Searching for Cockshutts – from Australia

Ted (Edmund) Flack lives in Brisbane Australia and is searching for information about the Cockshutt family (his grandmother’s family on his father’s side), who lived in the Pendle area from the 17th Century.The family oral tradition is that the Cockshutts were influential in the establishment of the Cotton industry in NE Lancashire. There is also a family connection with the Cockshutt Tractor Company in Canada.

When Edmund Cockshutt of Ball Grove died around 1820, he is said to have been a wealthy man owning interests in the following properties:
  • Ballgrove Estate;
  • Emmot Lane Estate;
  • Cotton Mills in Bough Gap in the  Forest Trawden;
  • Angram Green Estate at Worston;
  • Warsaw Hill Estate, and,
  • Howarth Estate.

Apparently the family properties were split up among Edmund Cockshutt’s very large family and much of it was subsequently lost in failed business ventures.

Ted has a family history blog and would be very interested to find out more about the life and times of Edmund Cockshutt b. 1729 and/or of his son Edmund Cockshutt b. 1753.
If you have any information about the Cockshutts, please leave a reply below.  Ted will be most grateful for any assistance people can give.

3 Replies to “Searching for Cockshutts – from Australia”

  1. Hello Ted, I came across your writings in search of information online regarding one of my ancestors, John Cockshutt,1609/10-1642.He was from Padiham,Lancashire, England. In 1641 he and his wife and 2 daughters immigrated to Charles County,Maryland, in the colonies. I am descended through his daughter Jane,born in England 1632,died 1699 in Maryland. I found the information about Catholicism and possible witchcraft very interesting. It does appear that some later descendants were Catholic but kept it hidden,and it only came out at their passings or in a will.
    I would love to discuss all this with you! I was in Lancashire in 1981, and lived in Canterbury in Kent 1970-1983, but had no notion about my family histories! My children were born in England.
    There are various facts I am trying to piece together.
    John Cockshutt’s daughter was Jane, with his wife Jane Hicks . And therein followed a Jane in every generation since ,it seems.
    This line is through my father’s father’s mother,Emeline Worley Atteberry and her father’s line.
    They all lived in Southern Illinois. I live in Pullman Washington state,near north Idaho ,since 1983.
    Please respond!?
    Sincere best wishes,
    Susan Atteberry

  2. I’m trying to identify the properties where Edmund Cockshutt (b.1809) and his son Joshua (b.1840) lived and worked in Colne. It appears that the house at “Ball Grove” is no longer and the Mills at Bough Gap and Ball Grove were demolished. It appears that Ball Grove Park now partially occupies the site of the house and Mill, but what about the “Emmot Lane Estate” and “Longroad” where Edmund Cockshutt’s daughter lived? Does anyone know of where the Coal Mine was on the Ball Grove Estate? Any suggestions would be gratefully received. Thank you.

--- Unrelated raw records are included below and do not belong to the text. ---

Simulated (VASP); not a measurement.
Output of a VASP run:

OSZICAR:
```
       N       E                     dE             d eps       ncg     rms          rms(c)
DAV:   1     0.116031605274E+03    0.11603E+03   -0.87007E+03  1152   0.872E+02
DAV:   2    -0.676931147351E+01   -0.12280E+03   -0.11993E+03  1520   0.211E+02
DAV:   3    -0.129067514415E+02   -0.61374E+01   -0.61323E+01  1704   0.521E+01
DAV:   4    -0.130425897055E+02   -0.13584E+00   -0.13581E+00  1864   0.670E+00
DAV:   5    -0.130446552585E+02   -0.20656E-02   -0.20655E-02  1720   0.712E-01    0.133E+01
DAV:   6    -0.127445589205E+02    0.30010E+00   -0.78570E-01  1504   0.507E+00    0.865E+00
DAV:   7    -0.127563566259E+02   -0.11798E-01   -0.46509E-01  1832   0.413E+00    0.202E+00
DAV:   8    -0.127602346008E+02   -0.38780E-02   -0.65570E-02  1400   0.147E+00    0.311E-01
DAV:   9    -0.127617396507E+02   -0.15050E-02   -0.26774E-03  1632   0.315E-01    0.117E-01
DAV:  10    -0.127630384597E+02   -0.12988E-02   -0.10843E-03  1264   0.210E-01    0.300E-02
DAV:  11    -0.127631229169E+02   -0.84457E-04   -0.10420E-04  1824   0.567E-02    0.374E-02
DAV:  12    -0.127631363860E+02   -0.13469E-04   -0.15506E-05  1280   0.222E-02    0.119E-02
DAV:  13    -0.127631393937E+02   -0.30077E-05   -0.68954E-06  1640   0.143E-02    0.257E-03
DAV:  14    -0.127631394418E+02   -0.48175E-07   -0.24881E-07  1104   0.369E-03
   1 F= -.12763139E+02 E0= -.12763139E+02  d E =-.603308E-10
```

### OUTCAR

  3. I am also descended from Edmund Cockshutt through his eldest son Edmund (whom I have as 1750 – 1825). I have a copy family tree which my uncle Hermon Cockshutt caused to be made. My mother copied it in part and annotated it. The Canada Cockshutts are descended from Edmund’s (the 1729 – 1821 Edmund)daughter Ann, who died in 1826. She married once, Blakey Tillotson in 1819. However, her son James was born in 1783. I don’t know the father’s identity (I guess not recorded, and James – illegitimate it seems – took his mother’s name). James went to Canada in 1827, the year after his mother died.

    The family legend is that in the 19th century the businesses were left to the sons, and the cash to the daughters, which can’t have helped!

    My great grandfather Joshua (1840 – 1916) owned a cotton mill, and the census records show his eldest son, Edmund (born about 1860) was apprenticed to him. At least two younger brothers, Nicholas and Joseph (my grandfather) became lawyers, as did my father, two of his three brothers, and now me.

    While not direct ancestors, Cockshutts also owned Wortley Ironworks in Yorkshire, of particular interest because it is now a museum, and a short book has been written of its history by the last commercial owner, C Reginald Andrews. The book includes a reproduction of a Cockshutt portrait.